Saturday Night Live main stage, recreated for an exhibit at the Museum of Broadcast Communications. (Steven Dahlman/Wikimedia Commons)

In a new parody skit, Saturday Night Live mocked GOP lawmakers’ recent interrogation of prestigious university presidents over their mishandling of and blasé attitude toward rampant antisemitism on their campuses.

During a congressional hearing last week, Republican House members grilled the presidents of Harvard University, the University of Pennsylvania, and the Massachusetts Institute of Technology about growing anti-Jewish hate in their student bodies. The trio emphasized the importance of free speech when asked how such noxious viewpoints gained a footing in their institutions and acceptability by their administrations.

When Representative Elise Stefanik (R., N.Y.) confronted Harvard president Claudine Gay over the chants of “intifada” at student protests, Gay said the calls for violence do not breach the university’s code of conduct.

Representative Kevin Kiley (R., Calif.) pressed Gay to explain why she suddenly felt the need to defend free speech at the college when it has such a notoriously bad record on free speech. Gay repeated that Harvard has a strong commitment to free speech and ideological diversity.

In its interpretation of the hearing, SNL derided Stefanik for her passionate questioning of the presidents. Stefanik was portrayed as a nagging, unintelligent interlocutor who was looking to score political points in probing the presidents about antisemitism. The Stefanik character interrupted the Gay character when she said the university condemns Islamaphobia in addition to other forms of bigotry.

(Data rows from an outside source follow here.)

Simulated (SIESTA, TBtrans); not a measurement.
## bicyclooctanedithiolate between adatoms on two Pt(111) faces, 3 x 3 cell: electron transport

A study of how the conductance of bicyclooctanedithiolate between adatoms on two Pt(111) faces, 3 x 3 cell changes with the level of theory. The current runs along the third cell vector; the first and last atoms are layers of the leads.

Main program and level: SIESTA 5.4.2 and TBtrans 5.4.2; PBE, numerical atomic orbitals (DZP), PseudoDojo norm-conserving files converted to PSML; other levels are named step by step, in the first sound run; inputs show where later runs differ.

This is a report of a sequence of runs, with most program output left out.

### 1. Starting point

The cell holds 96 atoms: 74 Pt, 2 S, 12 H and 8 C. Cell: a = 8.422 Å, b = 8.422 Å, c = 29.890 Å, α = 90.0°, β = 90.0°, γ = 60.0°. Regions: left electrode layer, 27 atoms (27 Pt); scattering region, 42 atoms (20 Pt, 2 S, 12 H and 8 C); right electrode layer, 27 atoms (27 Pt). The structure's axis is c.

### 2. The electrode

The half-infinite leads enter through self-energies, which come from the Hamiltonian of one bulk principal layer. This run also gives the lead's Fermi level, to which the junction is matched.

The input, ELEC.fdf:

“Elise did not watch it,” Alex DeGrasse, senior advisor to Stefanik, told National Review of the skit. “However, her office was flooded with messages from thousands of Americans across the political spectrum – Democrats and Republicans – who were appalled and disgusted by the antisemitic trash spewed by unfunny, morally bankrupt ‘comedians.'”

“SNL made history with the worst cold open ever because everyone knows there is absolutely no humor in the vile answers from the university presidents regarding their failure to condemn calls for the genocide of the Jewish people,” DeGrasse added.

The presidents received intense backlash after their poor presentation before Congress. On Saturday, a bipartisan group of 74 congressmen, led by Stefanik, urged the college’s governing boards to remove the leaders and demanded action to protect Jewish and Israeli students, professors, and faculty. University of Pennsylvania president Liz Magill then resigned from her position following accusations that she downplayed the rise of antisemitism on her campus.

In their testimony, the leaders failed to answer whether calling for the genocide of Jews would violate university policy. All three “were evasive and dismissive, failing to simply condemn such action,” according to the letter. “This should have been an easy and resounding ‘yes.’”

Kornbluth responded to the question by saying MIT would deem calls for Jewish genocide as harassment only if it was “targeted at individuals, not making public statements” and if it was “pervasive and severe.”

Magill said “it is a context-dependent decision” for UPenn. Asked to provide a “yes” or “no” answer, she added, “If the speech becomes conduct. It can be harassment, yes.”

Gay similarly said “it depends on the context” of the situation.

“There is no context in which calls for the genocide of Jews are acceptable rhetoric. Their failure to unequivocally condemn calls for the systematic murder of Jews is deeply alarming. It stands in stark contrast to the principles we expect leaders of top academic institutions to uphold,” the congressmen wrote. “It is hard to imagine any Jewish or Israeli student, faculty, or staff feeling safe when presidents of your member institutions could not say that calls for the genocide of Jews would have clear consequences on your campus.”

“If calls for genocide of the Jewish people are not in violation of your universities’ policies, then your universities are operating under a clear double standard,” they continued.

In recent weeks, reports of antisemitic incidents in the U.S. and around the world have surged. According to the Anti-Defamation League, at least 1,481 such incidents have been documented, including 292 involving college and university campus grounds. Additionally, 73 percent of Jewish college students said they experienced or witnessed antisemitism on campus since their fall semester began, as found in an ADL-Hillel International study.